Nine Touchstones of Spirituality

Nurture life.

"To honor, respect and support mothers and children. To recognize all people and all beings as connected in the web of life. To embody the intelligent love that is the ground of all being."

Walk in love and beauty.
"To appreciate the infinite diversity of all beings in the natural world, including ourselves and other human beings, and to sense that everything wants to be loved."

Trust the knowledge that comes through the body.
"Take seriously that our bodies are ourselves and that sensation and feeling are the guardians of life. To experience the joy and pain that comes to us through the body. To allow the power of the erotic to lead us to question the denial of pleasure and satisfaction that is inherent in the ethos of domination. Ground ourselves in the earth and to acknowledge our interdependence in the web of life. Trusting body experience also means never giving ourselves over to any authority - no wise man, no guru, no spiritual teacher, no spiritual tradition, no politician, no wise woman, no one."

Speak the truth about conflict, pain, and suffering.
"Not idealizing life. Not denying the realities of our personal and social lives. For many of us, childhood and other traumas have been intensified because conflict was denied and we were not allowed to feel our pain. Denial is also a social phenomenon . . . Denial is only possible when we sever our minds from our bodies."

Take only what you need.
”Acknowledge that conflict - taking the lives of other beings - is inherent in human life and thus encourages restraint."

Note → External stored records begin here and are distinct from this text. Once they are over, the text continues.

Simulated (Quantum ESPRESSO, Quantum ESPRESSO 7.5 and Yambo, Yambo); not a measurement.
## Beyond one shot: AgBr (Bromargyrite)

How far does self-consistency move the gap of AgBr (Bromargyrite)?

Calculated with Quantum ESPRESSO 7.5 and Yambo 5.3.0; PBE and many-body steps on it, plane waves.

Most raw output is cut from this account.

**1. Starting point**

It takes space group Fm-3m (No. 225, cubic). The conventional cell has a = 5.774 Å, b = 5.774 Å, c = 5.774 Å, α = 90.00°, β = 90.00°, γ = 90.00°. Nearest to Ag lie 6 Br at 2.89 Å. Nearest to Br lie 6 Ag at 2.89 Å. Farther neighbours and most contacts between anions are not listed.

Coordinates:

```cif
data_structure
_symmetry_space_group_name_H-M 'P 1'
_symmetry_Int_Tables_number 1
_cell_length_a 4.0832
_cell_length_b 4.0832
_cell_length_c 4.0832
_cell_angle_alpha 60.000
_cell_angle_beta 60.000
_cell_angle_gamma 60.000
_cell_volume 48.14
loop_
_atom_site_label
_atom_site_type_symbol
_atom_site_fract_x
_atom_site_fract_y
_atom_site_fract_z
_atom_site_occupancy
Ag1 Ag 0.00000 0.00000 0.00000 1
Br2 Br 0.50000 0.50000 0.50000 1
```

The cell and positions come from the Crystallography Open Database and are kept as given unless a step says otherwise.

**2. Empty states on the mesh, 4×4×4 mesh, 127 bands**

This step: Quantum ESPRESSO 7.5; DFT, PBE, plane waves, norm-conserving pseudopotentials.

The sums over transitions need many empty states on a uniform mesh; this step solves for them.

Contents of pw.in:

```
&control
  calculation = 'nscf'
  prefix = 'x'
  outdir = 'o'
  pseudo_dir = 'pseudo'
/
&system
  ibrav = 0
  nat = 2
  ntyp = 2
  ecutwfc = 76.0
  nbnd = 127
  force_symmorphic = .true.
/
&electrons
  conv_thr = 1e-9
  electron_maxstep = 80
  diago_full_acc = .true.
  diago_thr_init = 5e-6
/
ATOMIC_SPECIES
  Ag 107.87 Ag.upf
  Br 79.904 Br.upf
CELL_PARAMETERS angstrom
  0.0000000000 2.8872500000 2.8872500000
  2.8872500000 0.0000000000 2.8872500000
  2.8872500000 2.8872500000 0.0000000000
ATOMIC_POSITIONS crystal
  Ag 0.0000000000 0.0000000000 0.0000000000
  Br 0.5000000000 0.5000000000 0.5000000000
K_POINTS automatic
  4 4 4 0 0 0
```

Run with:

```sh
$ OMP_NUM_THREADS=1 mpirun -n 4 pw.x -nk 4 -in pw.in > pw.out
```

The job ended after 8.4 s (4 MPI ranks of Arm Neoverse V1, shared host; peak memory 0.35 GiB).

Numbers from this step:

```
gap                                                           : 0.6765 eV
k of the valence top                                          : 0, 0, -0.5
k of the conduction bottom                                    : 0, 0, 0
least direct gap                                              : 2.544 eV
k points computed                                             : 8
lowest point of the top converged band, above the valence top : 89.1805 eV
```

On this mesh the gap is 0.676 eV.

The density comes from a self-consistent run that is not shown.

Think about the consequences of your actions for seven generations.
"Affirms interconnection and asks us to consider not only our own needs, but those of al our relations for seven generations as we take and give back to the circle of life . . . We are not asked to hold ourselves to impossible models of perfection, but to consider the consequences of our actions on a scale we can comprehend."

Approach the taking of life with great restraint.
"Taking only what we need . . . those of us who live in industrialized countries take so much more than we really need without thinking of the lives that are lost. And because as individuals, communities, and societies we so readily resort to violence and warfare to resolve personal, ethnic, and national conflicts."

Practice great generosity.
"If we are to gain the power to act, we must acknowledge that no one of us can take on all the burdens of the world. As we recognize our strengths and forgive our limitations, we can begin to approach others with a generous spirit. A Native American philosophy asks us to always "speak the best of one another and perceive the best in everything." And adds "it is a strenuous discipline in these times to practice this." We must speak the truth about the harm dominator societies are doing to ourselves, to other people, and the web of life. Yet it requires great discipline to understand the harm that white people have done to Native Americans and other people of color without concluding that all white people are mean and that white culture has nothing of value in it . . . Though great harm has been done, very few people or groups have nothing to commend them. When we polarize situations, we make it difficult for our "adversaries" to change, and we begin to perceive ourselves unrealistically as "all good.""

Repair the web.
"We are living in a world where the bonds of relationship and community are broken by violence . . . it calls us to transform our personal relationships, our social and cultural institutions, and our relation to the natural world."